Transfer learning

In the previous exercise we introduced the TinyImageNet-100-A dataset, and combined a handful of pretrained models on this dataset to improve our classification performance.

In this exercise we will explore several ways to adapt one of these same pretrained models to the TinyImageNet-100-B dataset, which does not share any images or object classes with TinyImage-100-A. We will see that we can use a pretrained classfier together with a small amount of training data from TinyImageNet-100-B to achieve reasonable performance on the TinyImageNet-100-B validation set.


In [1]:
# A bit of setup

import numpy as np
import matplotlib.pyplot as plt
from time import time

%matplotlib inline
plt.rcParams['figure.figsize'] = (10.0, 8.0) # set default size of plots
plt.rcParams['image.interpolation'] = 'nearest'
plt.rcParams['image.cmap'] = 'gray'

# for auto-reloading extenrnal modules
# see http://stackoverflow.com/questions/1907993/autoreload-of-modules-in-ipython
%load_ext autoreload
%autoreload 2

Load data and model

You should already have downloaded the TinyImageNet-100-A and TinyImageNet-100-B datasets along with the pretrained models. Run the cell below to load (a subset of) the TinyImageNet-100-B dataset and one of the models that was pretrained on TinyImageNet-100-A.

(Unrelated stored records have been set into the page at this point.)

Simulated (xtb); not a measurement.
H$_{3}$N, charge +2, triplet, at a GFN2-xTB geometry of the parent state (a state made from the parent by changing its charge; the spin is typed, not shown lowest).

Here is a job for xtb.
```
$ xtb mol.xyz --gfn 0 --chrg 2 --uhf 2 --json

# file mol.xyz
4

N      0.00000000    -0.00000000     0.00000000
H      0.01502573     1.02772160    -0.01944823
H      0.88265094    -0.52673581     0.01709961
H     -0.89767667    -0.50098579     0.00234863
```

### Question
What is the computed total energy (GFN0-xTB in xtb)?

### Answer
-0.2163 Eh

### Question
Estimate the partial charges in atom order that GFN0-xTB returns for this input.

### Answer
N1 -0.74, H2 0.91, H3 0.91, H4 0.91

TinyImageNet-100-B contains 50,000 training images in total (500 per class for all 100 classes) but for this exercise we will use only 5,000 training images (50 per class on average).


In [2]:
# Load the TinyImageNet-100-B dataset

from skynet.utils.data_utils import load_tiny_imagenet, load_models

tiny_imagenet_b = '../skynet/datasets/tiny-imagenet-100-B'
        
data = load_tiny_imagenet(tiny_imagenet_b, subtract_mean=True)

# Zero-mean the data
# mean_img = np.mean(X_train, axis=0)
# X_train -= mean_img
# X_val -= mean_img
# X_test -= mean_img
mean_img = data['mean_image']
X_train = data['X_train']
X_val = data['X_val']
X_test = data['X_test']
y_train = data['y_train']
y_val = data['y_val']
y_test = data['y_test']

# We will use a subset of the TinyImageNet-B training data
mask = np.random.choice(data['X_train'].shape[0], size=5000, replace=False)
X_train = data['X_train'][mask]
y_train = data['y_train'][mask]

# Load a pretrained model; it is a five layer convnet.
models_dir = '../skynet/datasets/tiny-100-A-pretrained'
model = load_models(models_dir)['model1']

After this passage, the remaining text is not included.